Sen. Joseph Lieberman ’64 LAW ’67 played the early bird Sunday morning with a campaign stop at Temple Street’s Diner 21, where the embattled politician chatted with voters, trying to spread his cheery optimism and convince the breakfasting families that he is still a thoroughly grounded Connecticut native, despite his 18 years in Washington.

Since Ned Lamont SOM ’80, now the Democratic candidate for U.S. Senate, defeated Lieberman in the August primary, Lieberman has been working hard to counter Lamont’s charges that he had become out of touch with his home state. The Diner 21 stop was part of the Lieberman campaign’s “Joe’s Doors and Diners” effort, which has sent the senator around the state shaking hands and reminding voters of his history as their elected representative.

The visit also coincided with the release of the campaign’s third television ad, which focuses on the senator’s record since 1970, when he was first elected to the state senate. The ad references Lieberman’s participation in the 1960s civil-rights march and his support for the environment as a state senator and later as Connecticut’s attorney general.
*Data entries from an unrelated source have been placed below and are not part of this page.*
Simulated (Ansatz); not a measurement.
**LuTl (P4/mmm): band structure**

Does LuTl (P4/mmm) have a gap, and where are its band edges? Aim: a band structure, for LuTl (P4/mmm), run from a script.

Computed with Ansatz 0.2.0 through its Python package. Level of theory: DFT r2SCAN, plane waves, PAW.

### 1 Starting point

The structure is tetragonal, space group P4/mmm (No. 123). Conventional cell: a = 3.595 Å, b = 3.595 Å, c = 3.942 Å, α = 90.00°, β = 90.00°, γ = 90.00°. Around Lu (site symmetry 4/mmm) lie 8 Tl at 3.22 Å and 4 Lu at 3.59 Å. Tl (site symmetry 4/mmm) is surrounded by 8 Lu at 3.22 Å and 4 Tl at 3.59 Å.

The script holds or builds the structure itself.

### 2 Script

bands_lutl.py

But Sunday at 9:45 a.m., when Lieberman arrived, the connections he tried to make while wandering from table to table were much more immediate. One woman told the senator she was a professor of fiction writing at Southern Connecticut State University, and the senator, who used to live in the Westville neighborhood near the school, reminisced momentarily about the days when SCSU was just a teacher’s college, not a full-fledged university.

As he shook hands and took snapshots with the patrons — no more than six of the diner’s tables were full — the senator returned repeatedly to one theme: his optimism about the nation’s progress.

“I’ve got a good feeling about where we are now,” he told one elderly couple who used to live in New Haven but have since retired to Florida. “It’s going to turn soon.”

But while a number of those inside the restaurant said they were undecided about the election, they welcomed Lieberman’s visit. He was not so warmly welcomed on the sidewalk outside, where Ed Anderson ’91 and Keith Crane, two local Lamont supporters, were picketing against the Iraq war, as they said they do at all of Lieberman’s New Haven campaign events.

Having arrived at Diner 21 bright and early, the two spoke briefly with Scott Overland, Lieberman’s deputy press secretary, who tried to answer the pair’s questions on why Overland, a Democrat, works for a candidate who polls better among Republicans than Democrats.

“I think a lot of Republicans don’t like their guy (Alan Schlesinger),” Overland said. “They’ve got to vote for someone.”

The high approval ratings for Lieberman among Republicans might be his key to victory. According to an Aug. 17 poll by Quinnipiac University, Lieberman has 49 percent of the vote to Lamont’s 38 percent, though only 35 percent of Democrats said they would vote for the incumbent senator.

On Sunday morning, Lieberman said he is not overwrought from the election. He recently moved to downtown New Haven, to an apartment on Chapel Street, and he said he has been enjoying taking morning walks through the Yale campus and through nearby Grove Street Cemetery, where he has been strolling since he was a law student and his professor urged the students to go there to unwind.

“‘If you ever feel stressed or overwhelmed by your work, just cross the street,’” Lieberman recalls his professor saying. Now, though, he insists that he just considers the cemetery “just a beautiful place to walk. … The last thing I’d want you to think is that I’m stressed.”